Markforged year in review: introducing the New Material – Onyx

Markforged revloutized 3D printing with a new material.

Since the launch of the new Onyx filament, Markforged’s applications team has been testing the limits of this industrial strength 3D printing material and are still discovering new ways to use it.

Let’s take a look back at the frist part printed in Onyx: 3D printed shock absorber springs.

So let’s start from the beginning.

As you may have seen from the reinforced living hinges post, I (Alex Crease) have been experimenting with the flexibility of the filaments. While Onyx is stiffer than Tough Nylon, when it is not reinforced it is still a bit pliable. When originally testing its overhang tolerance to showcase dimensional stability.

Originally printed as an overhang test, this print also shows you can make 3D printed springs with Onyx!

Originally to show how it handled overhangs and realised…it also functioned as a spring!

It turns out that Onyx is strong enough and flexible enough in the Z direction to actually allow for 3D printed springs, both for extension and compression.

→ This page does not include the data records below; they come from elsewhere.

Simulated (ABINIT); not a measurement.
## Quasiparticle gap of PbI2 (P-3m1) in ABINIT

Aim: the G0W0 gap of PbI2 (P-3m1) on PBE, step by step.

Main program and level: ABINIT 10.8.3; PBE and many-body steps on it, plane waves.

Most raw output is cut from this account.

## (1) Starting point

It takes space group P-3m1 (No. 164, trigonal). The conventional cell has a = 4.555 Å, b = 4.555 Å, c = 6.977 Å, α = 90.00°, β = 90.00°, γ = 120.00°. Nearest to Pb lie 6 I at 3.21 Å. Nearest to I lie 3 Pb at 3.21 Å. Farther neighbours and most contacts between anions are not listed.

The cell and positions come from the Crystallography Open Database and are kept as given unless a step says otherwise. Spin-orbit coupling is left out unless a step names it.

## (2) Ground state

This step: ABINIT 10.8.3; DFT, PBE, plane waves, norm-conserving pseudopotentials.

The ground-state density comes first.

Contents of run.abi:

By altering the dimensions: thickness, coil diameter, pitch, etc, I figure you can adjust the spring constant to create different damping behaviours, but this has yet to be tested.

The compression spring was just a 3D printed coil with no support material, while the extension spring I actually designed with two coils, essentially making two springs in parallel. Both were printed without support material, so in the extension spring design, each section of coil is actually resting on the section below it.

Taking it another step further to create the shock absorber. Instead of printing the springs exposed, I enclosed them in a cylinder and added a shaft and mounting holes. Everything in Onyx is actually a single part, so it is all connected.

The cross section of the 3D printed shock absorber.

Note that there are actually three parts in this shock: the largest part is the main body, which includes the cylinder, shaft, and spring all connected and printed as one piece in Onyx.

I was concerned for the friction between a few of the surfaces – including the spring contacting the inside wall of the cylinder, and the shaft rubbing against its hole through the top of the cylinder, so the other two pieces are printed in nylon, as Nylon is a bit smoother than our Onyx filament, and nylon is commonly used for bushing material.

And there you have it, a fully 3D printed shock absorber.